Operator CNR International has been slammed by the safety watchdog after it was found to have delayed 36,000 hours of North Sea maintenance.
In a damning improvement notice, the Healthy and Safety Executive (HSE) flagged a number of issues contributing to a “potential increase in operating risk” on three of the company’s offshore platforms.
It follows an inspection of CNR’s onshore headquarters carried out by an HSE official in February.
They were assessing the “installation integrity management arrangements” CNR uses to oversee the Ninian South, Ninian Central and Tiffany installations.
Several “process safety management integrity trends” cropped up, leading HSE to think that there has been a possible rise in operational dangers.
It was found that during February, of the 247,000 offshore execution hours requested to remediate materials and corrosion defect reports (MCDRs) across all three platforms, only 211,000 hours had been authorised.

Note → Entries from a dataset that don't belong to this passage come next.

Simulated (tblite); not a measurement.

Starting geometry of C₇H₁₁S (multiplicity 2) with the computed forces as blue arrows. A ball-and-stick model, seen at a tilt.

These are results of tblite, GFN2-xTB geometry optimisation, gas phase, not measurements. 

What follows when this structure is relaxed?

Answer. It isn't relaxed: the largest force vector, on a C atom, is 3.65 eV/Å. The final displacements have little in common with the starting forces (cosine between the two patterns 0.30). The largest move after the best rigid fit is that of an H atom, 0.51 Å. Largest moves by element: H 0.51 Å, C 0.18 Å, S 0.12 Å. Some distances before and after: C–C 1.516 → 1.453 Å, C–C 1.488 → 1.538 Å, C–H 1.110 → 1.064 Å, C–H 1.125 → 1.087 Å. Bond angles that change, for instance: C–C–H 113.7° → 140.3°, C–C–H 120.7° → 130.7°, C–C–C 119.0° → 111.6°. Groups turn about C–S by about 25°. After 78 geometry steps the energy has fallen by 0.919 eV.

Moreover from January to February high-risk MDCRs increased from 131 to 162 – the number of moderate-high to high risk items has held firm at around 700 to 800 over the last 18 months.
Upon further inspection of CNR’s “integrity management arrangement”, the HSE identified a “number of deficiencies” relating to its maintenance management “strategy, processes, planning & execution”.
They include the company’s plans for handling “external corrosion on the firewater pipe work systems” on the Ninian South and Central.
It had become one of “wholesale replacement” instead of “localised repair” due to the level of “degradation”, the HSE said.
There was also found to be an “increased reliance” by CNR on defined life repairs (DLRs) over the last five years on all three platforms.
That is on top of “poor management processes” in place for ensuring that “suitable inspections of DLRs” were carried out at the required intervals.
Worryingly the HSE also found the “dead leg register” on the Ninian South contained a “significant number of lines” that had not been inspected.
A dead leg is part of a pipeline that normally has no or minimal flow passing through it.
Some of those the watchdog spotted were inspected over five years ago and “appeared overdue whilst approaching minimum wall thickness for safe operation”.
Concluding, the HSE said: “As a result of the above, you have failed to make and give effect to such arrangements as are appropriate for the effective organisation, control, monitoring and review of the preventive and protective measures for managing your installation integrity risks on your aforementioned installations.”
CNR has until September 30 to comply with the improvement notice.
A spokeswoman for the company said: “CNR International (UK) Limited confirms that on 24th March 2022 an Improvement Notice was served by the Health and Safety Executive in relation to integrity management arrangements across our North Sea assets.
“Safety is a core value at CNR International. The company will comply with the notice in the prescribed timeframe.”
On two separate occasions in the space of less than a year workers had to be removed from the Ninian South due to weather, first in April 2021 and again in January.
It has sparked concerns about the safety of the installation, 240 miles off Aberdeen, and one union boss called into question the long-term future of the platform.